[
https://issues.apache.org/jira/browse/HBASE-7245?page=com.atlassian.jira.plugin.system.issuetabpanels:comment-tabpanel&focusedCommentId=13508857#comment-13508857
]
Matteo Bertozzi commented on HBASE-7245:
----------------------------------------
The set of operations that have this kind of problem are:
* create table: remove the table if failed (rollback) the user already
received the failure
* delete table: finish removing the table (rollforward) restoring the table is
impossible
* clone table: remove the table if failed (rollback) same as create table
* restore table: finish restoring the table (rollforward) finish the restore
* snapshot: removing the tmp folder (rollback)
One simple solution is to drop a "operation lock" file in the table folder, and
on master startup, if the file is present look at the operation enum serialized
and execute the "rollback/rollforward". (Note that if the master is not down,
you can do the recovery catching the exception)
> Recovery on failed restore.
> ---------------------------
>
> Key: HBASE-7245
> URL: https://issues.apache.org/jira/browse/HBASE-7245
> Project: HBase
> Issue Type: Sub-task
> Components: Client, master, regionserver, snapshots, Zookeeper
> Reporter: Jonathan Hsieh
> Assignee: Matteo Bertozzi
> Fix For: hbase-6055, 0.96.0
>
>
> Restore will do updates to the file system and to meta. it seems that an
> inopportune failure before meta is completely updated could result in an
> inconsistent state that would require hbck to fix.

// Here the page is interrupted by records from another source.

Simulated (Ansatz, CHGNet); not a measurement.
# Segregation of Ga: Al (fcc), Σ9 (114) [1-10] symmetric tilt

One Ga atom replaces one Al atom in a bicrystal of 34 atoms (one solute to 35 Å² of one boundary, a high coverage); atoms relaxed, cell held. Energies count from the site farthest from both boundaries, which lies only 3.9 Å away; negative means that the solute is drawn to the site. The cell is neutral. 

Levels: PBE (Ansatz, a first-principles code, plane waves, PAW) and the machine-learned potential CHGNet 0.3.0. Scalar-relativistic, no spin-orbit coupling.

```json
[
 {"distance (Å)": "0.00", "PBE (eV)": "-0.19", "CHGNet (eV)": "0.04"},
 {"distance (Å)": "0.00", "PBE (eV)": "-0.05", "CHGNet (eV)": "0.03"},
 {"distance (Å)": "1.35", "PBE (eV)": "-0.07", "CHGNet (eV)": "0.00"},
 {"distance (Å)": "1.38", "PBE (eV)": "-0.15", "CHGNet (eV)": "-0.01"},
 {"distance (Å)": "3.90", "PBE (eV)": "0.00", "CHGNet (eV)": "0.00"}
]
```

> We should define what the semantics are for recovering from this. Some
> suggestions:
> 1) Fail Forward (see some log saying restore's meta edits not completed, then
> gather information necessary to build it all from fs, and complete meta
> edits.).
> 2) Fail backwards (see some log saying restore's meta edits not completed,
> delete incomplete snapshot region entries from meta.)
> I think I prefer 1 -- if two processes end somehow updating (somehow the
> original master didn't die, and a new one started up) they would be
> idempotent. If we used 2, we could still have a race and still be in a bad
> place.
--
This message is automatically generated by JIRA.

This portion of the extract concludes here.